Thanks for you comment.

I'm open for discussion if the API should be based on framebuffers or
GEM objects.

Initially I thought that GEM objects would be enough, but later I
noticed that in such case user would need to provide at least width,
height, stride, start offset and pixel format - all parameters that
are already used to create framebuffer object. Operating on GEM
buffers will also make support for images composed from multiple
buffers (like separate GEM objects for luma/chroma parts in case of
planar formats) a bit harder. Same about already introduced API for
fb-modifiers. I just don't want to duplicate all of it in fbproc API.

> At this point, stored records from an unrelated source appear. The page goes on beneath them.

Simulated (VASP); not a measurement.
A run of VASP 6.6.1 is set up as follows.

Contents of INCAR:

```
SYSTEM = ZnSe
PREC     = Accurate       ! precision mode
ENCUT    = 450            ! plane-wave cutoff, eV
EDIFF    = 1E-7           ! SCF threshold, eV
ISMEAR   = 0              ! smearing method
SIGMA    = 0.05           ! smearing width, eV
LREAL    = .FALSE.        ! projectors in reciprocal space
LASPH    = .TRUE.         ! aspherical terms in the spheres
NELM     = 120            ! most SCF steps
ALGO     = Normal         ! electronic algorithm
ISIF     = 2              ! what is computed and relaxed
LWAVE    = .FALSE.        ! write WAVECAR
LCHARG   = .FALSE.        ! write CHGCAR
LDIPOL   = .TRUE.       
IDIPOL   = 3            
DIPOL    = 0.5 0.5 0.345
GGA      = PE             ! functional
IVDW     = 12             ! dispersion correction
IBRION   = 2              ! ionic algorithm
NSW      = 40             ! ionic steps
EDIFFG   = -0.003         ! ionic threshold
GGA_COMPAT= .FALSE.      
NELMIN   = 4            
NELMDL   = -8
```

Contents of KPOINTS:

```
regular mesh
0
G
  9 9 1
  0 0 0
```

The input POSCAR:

Operating on framebuffer objects also helps to reduce errors in
userspace. One can already queue the result of processing to the
display hardware and this way avoid common issues related to debugging
why the processed image is not displayed correctly due to incorrectly
defined pitch/fourcc/start offset/etc. This is however not really a
strong advantage of framebuffers.


>
> Anyway, great work!
>
> With best wishes,
> Tobias
>
>
> Marek Szyprowski wrote:
>> Dear all,
>>
>> This is the initial proposal for extending DRM API with generic support for
>> hardware modules, which can be used for processing image data from the one
>> memory buffer to another. Typical memory-to-memory operations are:
>> rotation, scaling, colour space conversion or mix of them. In this proposal
>> I named such hardware modules a framebuffer processors.
>>
>> Embedded SoCs are known to have a number of hardware blocks, which perform
>> such operations. They can be used in paralel to the main GPU module to
>> offload CPU from processing grapics or video data. One of example use of
>> such modules is implementing video overlay, which usually requires color
>> space conversion from NV12 (or similar) to RGB32 color space and scaling to
>> target window size.
>>
>> Till now there was no generic, hardware independent API for performing such
>> operations. Exynos DRM driver has its own custom extension called IPP
>> (Image Post Processing), but frankly speaking, it is over-engineered and not
>> really used in open-source. I didn't indentify similar API in other DRM
>> drivers, besides those which expose complete support for the whole GPU.
>>
>> However, the need for commmon API has been already mentioned on the mailing
>> list. Here are some example threads:
>> 1. "RFC: hardware accelerated bitblt using dma engine"
>> http://www.spinics.net/lists/dri-devel/msg114250.html
>> 2. "[PATCH 00/25] Exynos DRM: new life of IPP (Image Post Processing) 
>> subsystem"
>> https://lists.freedesktop.org/archives/dri-devel/2015-November/094115.html
>> https://lists.freedesktop.org/archives/dri-devel/2015-November/094533.html
>>
>> The proposed API is heavily inspired by atomic KMS approach - it is also
>> based on DRM objects and their properties. A new DRM object is introduced:
>> framebuffer processor (called fbproc for convenience). Such fbproc objects
>> have a set of standard DRM properties, which describes the operation to be
>> performed by respective hardware module. In typical case those properties
>> are a source fb id and rectangle (x, y, width, height) and destination fb
>> id and rectangle. Optionally a rotation property can be also specified if
>> supported by the given hardware. To perform an operation on image data,
>> userspace provides a set of properties and their values for given fbproc
>> object in a similar way as object and properties are provided for
>> performing atomic page flip / mode setting.
>>
>> The proposed API consists of the 3 new ioctls:
>> - DRM_IOCTL_MODE_GETFBPROCRESOURCES: to enumerate all available fbproc
>>objects,
>> - DRM_IOCTL_MODE_GETFBPROC: to query capabilities of given fbproc object,
>> - DRM_IOCTL_MODE_FBPROC: to perform operation described by given property
>>set.
>>
>> The proposed API is extensible. Drivers can attach their own, custom
>> properties to add support for more advanced picture processing (for example
>> blending).
>>
>> Please note that this API is intended to be used for simple memory-to-memory
>> image processing hardware not the full-blown GPU blitters, which usually
>> have more features. Typically blitters provides much more operations beside
>> simple pixel copying and operate best if its command queue is controlled from
>> respective dedicated code in userspace.
>>
>> The patchset consist of 4 parts:
>> 1. generic code for DRM core for handling fbproc objects and ioctls
>> 2. example, quick conversion of Exynos Rotator driver 

[RFC 0/2] New feature: Framebuffer processors

2016-08-22 Thread Tobias Jakobi
Hey Marek,

I had a quick look at the series and I really like the new approach.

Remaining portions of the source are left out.